Every bill creates winners and losers. Here's who stands to gain and who bears the cost.

Who Benefits

  • Ethics oversight offices: supervising ethics offices gain explicit statutory authority to assess fees, compel divestiture, publish notices, and issue interpretive guidance—giving them sharper tools to enforce trading rules.
  • Public and market-watchdog organizations: the public notice requirement and online publication create a predictable, searchable trail of planned sales that improves transparency and helps investigators and journalists detect suspicious timing or patterns.
  • Retail investors and market integrity advocates: by widening the statutory reach to synthetic exposures and by forbidding purchases during service, the bill reduces specific pathways for opportunity-based conflicts and reinforces parity between lawmakers and ordinary investors.

Who Bears the Cost

  • Members of Congress and their immediate families: they must change portfolio construction, stop new purchases of covered investments while serving, file advance-sale notices, and face potentially substantial civil fees and forced sales.
  • Clerk of the House/Secretary of the Senate and congressional ethics staffs: they must build or expand intake, publication, and case-management systems, handle compliance reviews and appeals, and draft interpretive guidance—work that requires staff time and likely additional funding.
  • Financial advisors and broker-dealers: they will need enhanced onboarding and surveillance for accounts tied to Members/spouses/dependents, add pre-trade restrictions, and counsel clients about the advance-notice window and divestiture risks, increasing compliance and advisory burdens.

Key Issues

The Core Tension

The Act pits two legitimate objectives against one another: reducing actual and perceived insider trading by restricting lawmakers’ market activity versus preserving Members’ ability to manage private wealth, minimize financial harms, and maintain privacy. Strong, automatic rules deter abuse and simplify enforcement but can be blunt—causing forced sales, administrative burdens, and workarounds—while narrowly tailored rules avoid overbreadth but risk leaving enforcement gaps and loopholes that undermine public confidence.

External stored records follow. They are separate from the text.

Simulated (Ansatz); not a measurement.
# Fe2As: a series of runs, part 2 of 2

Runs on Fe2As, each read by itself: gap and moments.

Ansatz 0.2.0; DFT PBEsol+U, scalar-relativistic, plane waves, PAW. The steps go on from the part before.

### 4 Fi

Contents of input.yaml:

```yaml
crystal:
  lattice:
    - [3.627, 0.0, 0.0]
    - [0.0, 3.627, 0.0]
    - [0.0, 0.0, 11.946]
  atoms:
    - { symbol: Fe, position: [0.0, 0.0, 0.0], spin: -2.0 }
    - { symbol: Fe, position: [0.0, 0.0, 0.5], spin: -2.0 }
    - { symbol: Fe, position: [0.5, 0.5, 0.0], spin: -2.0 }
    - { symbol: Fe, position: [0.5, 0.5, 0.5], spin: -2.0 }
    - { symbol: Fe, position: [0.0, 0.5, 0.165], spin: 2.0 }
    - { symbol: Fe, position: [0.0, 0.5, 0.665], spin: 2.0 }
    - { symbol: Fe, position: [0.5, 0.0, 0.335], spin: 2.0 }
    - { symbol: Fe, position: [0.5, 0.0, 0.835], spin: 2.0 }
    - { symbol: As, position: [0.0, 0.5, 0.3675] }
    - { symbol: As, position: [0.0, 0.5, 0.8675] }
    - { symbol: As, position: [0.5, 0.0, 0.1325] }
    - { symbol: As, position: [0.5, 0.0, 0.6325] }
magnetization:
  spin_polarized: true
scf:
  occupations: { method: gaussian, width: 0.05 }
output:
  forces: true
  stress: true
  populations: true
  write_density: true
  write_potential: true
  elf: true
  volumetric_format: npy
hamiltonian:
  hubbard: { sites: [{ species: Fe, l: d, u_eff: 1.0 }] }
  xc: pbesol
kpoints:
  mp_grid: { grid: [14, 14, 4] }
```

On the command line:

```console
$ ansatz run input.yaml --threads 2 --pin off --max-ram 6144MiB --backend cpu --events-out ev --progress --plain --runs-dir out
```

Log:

The statute sets a clear policy goal—reduce opportunities for insider trading by public officers—while leaving significant implementation work to supervising ethics offices and the Clerk/Secretary. Key ambiguities will require administrative clarification: what precisely counts as a 'comparable economic interest' when new derivative products emerge; how 'net gain realized' is calculated for complex option strategies; and how trusts with partial retained influence should be treated.

Those definitional questions will shape practical compliance obligations and may produce litigation if guidance is perceived as overbroad.

The enforcement design mixes a civil formulaic fee with compelled divestiture and public naming of intended sales. That combination raises procedural and fairness questions: the bill provides little in the text about appeal procedures or timing between assessment and compelled sale; supervising ethics offices will need to establish notice-and-comment-like procedures or internal adjudication to avoid due-process claims.

The statute's exceptions (occupational transactions for spouses; reinvested dividends; small-business interests; certain funds and trusts) are helpful but also create loopholes that sophisticated actors could exploit if guidance is not tightly written. Finally, forbidding payment of fees from official allowances and campaign coffers avoids obvious pay-to-escape risks but pushes financial responsibility onto the individual and could prompt resignation-and-referral dynamics the bill anticipates with DOJ referral authority.